June 7, 2021

Let's define Change around the creation of Value | Creating and Measuring Value

There is tension between Value as accounted for on financial statements versus by customers, operations and product development. Inspired by this tension, I consider my own experience leading change, and try to lay foundations for a Value-Driven Change Manifesto.

Let's define Change around the creation of Value | Creating and Measuring Value

Photo by Alex Azabache on Unsplash

Despite what everyone likes to think, the default assumption in most companies is that customers are here to stay. We easily rationalize away the reason customers leave and blame ineffective sales for not getting more customers to join.

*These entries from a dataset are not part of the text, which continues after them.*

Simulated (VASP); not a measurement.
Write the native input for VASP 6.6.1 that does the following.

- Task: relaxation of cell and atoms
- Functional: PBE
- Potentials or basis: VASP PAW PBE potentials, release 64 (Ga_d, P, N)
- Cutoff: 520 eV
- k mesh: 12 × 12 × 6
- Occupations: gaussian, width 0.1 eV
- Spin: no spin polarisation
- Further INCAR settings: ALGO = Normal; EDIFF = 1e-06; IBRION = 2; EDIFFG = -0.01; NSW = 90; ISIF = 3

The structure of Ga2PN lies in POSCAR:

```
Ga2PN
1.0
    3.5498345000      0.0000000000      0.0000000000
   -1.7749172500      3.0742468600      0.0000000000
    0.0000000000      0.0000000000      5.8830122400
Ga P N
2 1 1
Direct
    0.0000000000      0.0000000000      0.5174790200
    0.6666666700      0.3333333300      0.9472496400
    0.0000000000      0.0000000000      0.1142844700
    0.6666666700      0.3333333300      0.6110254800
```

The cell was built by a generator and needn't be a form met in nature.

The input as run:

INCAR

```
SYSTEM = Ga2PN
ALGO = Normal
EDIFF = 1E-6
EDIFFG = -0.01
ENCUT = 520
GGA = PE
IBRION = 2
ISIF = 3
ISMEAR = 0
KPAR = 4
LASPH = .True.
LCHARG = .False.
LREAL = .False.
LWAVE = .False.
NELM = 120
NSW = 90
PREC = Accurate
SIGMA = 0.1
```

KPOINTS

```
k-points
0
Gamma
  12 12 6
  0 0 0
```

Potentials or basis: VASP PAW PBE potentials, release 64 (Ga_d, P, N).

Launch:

It is easy for everyone to believe that the way things are is the way they are supposed to be and are likely to remain. If I had a euro for every time I heard a business leader say "you don't understand, Vincent, this is how our customers like it" or "look, we've been doing this for years, we know what our customers want", well... I'd have a few hundred euros more.

Yet, in every company, if we pay attention and refrain from looking for excuses to feel good about ourselves, we will discover a myriad ways in which our company gets in the way of our customers accomplishing their goals. Yes, how our company, by design, prevents users from getting things done.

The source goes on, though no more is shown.